Adding clustering algorithms¶
The clustering module stores all the classes and functions to perform routes
clustering, so if you would like to add a new algorithm, this is the module you will need to modify.
Below, we firstly give a brief description of the module architecture and then we show a practical example
for including a new algorithm.
clustering overview¶
The module is composed by a factory structure. The subclasses of the abstract class
ClusterCalculator implement the concrete cluster
calculators for applying the clustering algorithms.
For each subclass the concrete implementation of the abstract method
get_clustering() is developed.
The ClusterFactory class handles the calls to
the correct ClusterCalculator subclass based on the user’s input.
The factory is wrapped by the facade function clusterer().
It takes a list of graph objects, the ‘name’ of the clustering algorithm that should be used
and a series of parameters related to the molecular and reaction fingerprints
and to the chemical similarity calculation to be used.
Implementing a new clustering algorithm¶
In order to include a new clustering algorithm among those available in LinChemIn, you
firstly need to create a new subclass of the abstract class
ClusterCalculator in the clustering module and
implement its concrete get_clustering() method.
class CustomClusteringAlgorithm(ClusterCalculator)
""" Subclass of ClusterCalculator applying the CustomClusteringAlgorithm. """
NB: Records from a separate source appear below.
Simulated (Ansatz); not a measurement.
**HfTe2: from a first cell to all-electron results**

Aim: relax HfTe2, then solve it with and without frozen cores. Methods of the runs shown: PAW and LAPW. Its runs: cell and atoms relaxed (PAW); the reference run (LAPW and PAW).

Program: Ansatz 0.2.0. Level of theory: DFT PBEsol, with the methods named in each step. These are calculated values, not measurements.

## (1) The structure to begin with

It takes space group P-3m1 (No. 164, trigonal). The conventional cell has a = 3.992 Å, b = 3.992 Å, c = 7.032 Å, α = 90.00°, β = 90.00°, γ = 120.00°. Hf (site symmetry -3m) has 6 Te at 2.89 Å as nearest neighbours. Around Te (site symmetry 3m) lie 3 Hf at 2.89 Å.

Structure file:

def get_clustering(self, dist_matrix, save_dist_matrix, **kwargs):
# some super cool code
return (clustering, dist_matrix) if save_dist_matrix == True else clustering
The last step is to add the ‘name’ of your algorithm to the available_clustering_algorithms dictionary,
to make it available to the factory.
available_clustering_algorithms = {
'hdbscan': {'value': HdbscanClusterCalculator(),
'info': 'HDBscan algorithm. Not working with less than 15 routes'},
'agglomerative_cluster': {'value': AgglomerativeClusterCalculator(),
'info': 'Agglomerative Clustering algorithm. '
'The number of clusters is optimized '
'computing the silhouette score'},
'new_cluster': {'value': CustomClusteringAlgorithm(),
'info': 'Brief description that will appear in the helper function'},
}
You can now use your newly developed clustering algorithm by calling the
clusterer() function:
from linchemin.rem.clustering import clusterer
cluster1, matrix = clusterer(syngraphs, ged_method='nx_ged',
clustering_method='new_cluster')
Your new clustering algorithm can also be used through the facade()
function:
from linchemin.interfaces.facade import facade
cluster, metadata = facade('clustering', routes_list, clustering_method='new_cluster')